Star Gas Resets Record Date for Rights Offering and Will Further Adjourn Special Meeting of Unitholders.
The new Soros Group proposal includes, among other things, a proposed tender offer by the Soros Group for up to 15 million common units at a price of $3.00 per unit. The new Soros Group proposal contemplates a $67.5 million rights offering to Star's common unitholders at a price of $2.25 per common unit, with the common units purchased by the Soros Group through the tender offer being eligible to participate in the rights offering and the Soros Group providing a standby commitment to backstop the entire rights offering. Additional information relating to the new Soros Group proposal was contained in Star's press release issued earlier today.
The board of directors (the "Board") of Star's general partner, Star Gas, LLC, will be reviewing and evaluating the new Soros Group proposal in the near future, and after such review will publicly announce by press release the Board's determination as to whether the new Soros Group proposal constitutes a "Superior Proposal" under the terms of the existing Kestrel Unit Purchase Agreement, as amended.
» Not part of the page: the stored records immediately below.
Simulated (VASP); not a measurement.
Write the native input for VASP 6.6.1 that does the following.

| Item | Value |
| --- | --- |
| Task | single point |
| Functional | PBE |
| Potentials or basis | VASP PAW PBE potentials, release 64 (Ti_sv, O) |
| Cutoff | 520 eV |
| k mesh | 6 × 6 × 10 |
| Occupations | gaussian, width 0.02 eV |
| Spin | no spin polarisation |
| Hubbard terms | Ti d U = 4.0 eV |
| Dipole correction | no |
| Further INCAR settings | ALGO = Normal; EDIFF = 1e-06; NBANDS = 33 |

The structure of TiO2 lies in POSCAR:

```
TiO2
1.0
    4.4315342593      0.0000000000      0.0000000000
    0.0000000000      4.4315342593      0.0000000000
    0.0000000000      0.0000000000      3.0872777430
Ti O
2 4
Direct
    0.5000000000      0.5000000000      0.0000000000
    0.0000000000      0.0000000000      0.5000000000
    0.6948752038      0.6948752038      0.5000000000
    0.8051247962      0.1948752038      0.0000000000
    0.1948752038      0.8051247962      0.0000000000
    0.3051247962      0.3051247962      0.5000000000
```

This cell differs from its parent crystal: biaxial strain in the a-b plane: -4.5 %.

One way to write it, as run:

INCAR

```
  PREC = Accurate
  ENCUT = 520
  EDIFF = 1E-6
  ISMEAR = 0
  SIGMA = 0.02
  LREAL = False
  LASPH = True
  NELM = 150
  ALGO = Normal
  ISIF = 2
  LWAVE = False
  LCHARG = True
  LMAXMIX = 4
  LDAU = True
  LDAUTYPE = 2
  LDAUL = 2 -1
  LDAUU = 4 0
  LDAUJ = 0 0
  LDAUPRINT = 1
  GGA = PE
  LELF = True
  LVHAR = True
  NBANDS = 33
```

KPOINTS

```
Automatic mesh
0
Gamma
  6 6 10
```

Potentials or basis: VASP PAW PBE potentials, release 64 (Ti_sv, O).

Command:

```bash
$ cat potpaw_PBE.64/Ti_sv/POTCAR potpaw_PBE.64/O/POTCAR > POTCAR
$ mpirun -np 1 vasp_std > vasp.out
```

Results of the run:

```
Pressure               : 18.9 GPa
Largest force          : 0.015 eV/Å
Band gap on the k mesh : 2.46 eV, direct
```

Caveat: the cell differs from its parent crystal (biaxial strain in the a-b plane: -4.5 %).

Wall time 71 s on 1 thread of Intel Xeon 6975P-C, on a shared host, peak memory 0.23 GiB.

As previously announced, Star does not have the ability to delay the special meeting of unitholders past the record date for the rights offering without Kestrel's consent. Kestrel advised the Partnership that it would not grant such consent, and accordingly the Board determined to reset the record date for the rights offering and adjourn the special meeting. Under rules of the New York Stock Exchange, the rights offering is required to be open for a minimum of 16 days, and accordingly the Partnership does not expect to be in a position to further delay the date of the adjourned special meeting without Kestrel's consent, which Star does not anticipate obtaining. Pursuant to the Kestrel Unit Purchase Agreement, as amended, the Board retains the ability to consider unsolicited proposals, and determine that such proposals are "Superior Proposals", after the date of the special meeting of unitholders and to terminate the Kestrel Unit Purchase Agreement in order to accept a superior proposal.
As previously announced on March 16, 2006, the Kestrel Unit Purchase Agreement, as amended by the Contingent Amendment, provides for, among other things: the receipt by the Partnership of $56.25 million in new equity financing through the issuance to Kestrel of 7,500,000 common units at $2.25 per unit for an aggregate of $16.875 million and the issuance of an additional 17,500,000 common units in a rights offering to Star's common unitholders at an exercise price of $2.25 per unit for an aggregate of $39.735 million. The rights in the Kestrel transaction agreements are non-transferable, and Kestrel has agreed to buy any common units not subscribed for in the rights offering. Pursuant to the Kestrel transaction, Kestrel Heat, LLC, a wholly owned subsidiary of Kestrel, would become the new general partner of the Partnership.
The agreements relating to the Kestrel transaction can be found as exhibits to the Partnership's Form 8-K, filed on December 5, 2005. The Partnership has also filed additional proxy materials relating to the Kestrel transaction on January 24, 2006, March 1, 2006, March 13, 2006 and March 17, 2006.
Forward Looking Information
This news release includes "forward-looking statements" which represent the Partnership's expectations or beliefs concerning future events that involve risks and uncertainties, including those associated with the approval of the recapitalization; the effect of weather conditions on our financial performance; anticipated proceeds from weather insurance; the price and supply of home heating oil; the consumption patterns of our customers; our ability to obtain satisfactory gross profit margins; our ability to obtain new customers and retain existing customers; our ability to effect strategic acquisitions or redeploy underperforming assets; the ultimate disposition of excess proceeds from the sale of the propane segment should the recapitalization not be consummated; the impact of litigation; the ongoing impact of the business process redesign project at the heating oil segment and our ability to address issues related to that project; natural gas conversions; future union relations and the outcome of current and future union negotiations; the impact of current and future environmental, health and safety regulations; customer creditworthiness; and marketing plans. All statements other than statements of historical facts included in this news release are forward-looking statements. Although the Partnership believes that the expectations reflected in such forward-looking statements are reasonable, it can give no assurance that such expectations will prove to have been correct. Important factors that could cause actual results to differ materially from the Partnership's expectations ("Cautionary Statements") are disclosed in this news release and in the Partnership's Annual Report on Form 10-K for the year ended September 30, 2005 and its Quarterly Report on Form 10-Q for the fiscal quarter ended December 31, 2005, including without limitation and in conjunction with the forward-looking statements included in this news release. All subsequent written and oral forward-looking statements attributable to the Partnership or persons acting on its behalf are expressly qualified in their entirety by the Cautionary Statements. Unless otherwise required by law, the Partnership undertakes no obligation to update or revise any forward-looking statements, whether as a result of new information, future events or otherwise after the date of this news release.
About Star Gas Partners
Star Gas Partners, L.P. is the nation's largest retail distributor of home heating oil. Additional information is available by obtaining the Partnership's SEC filings and by visiting Star's website at www.star-gas.com.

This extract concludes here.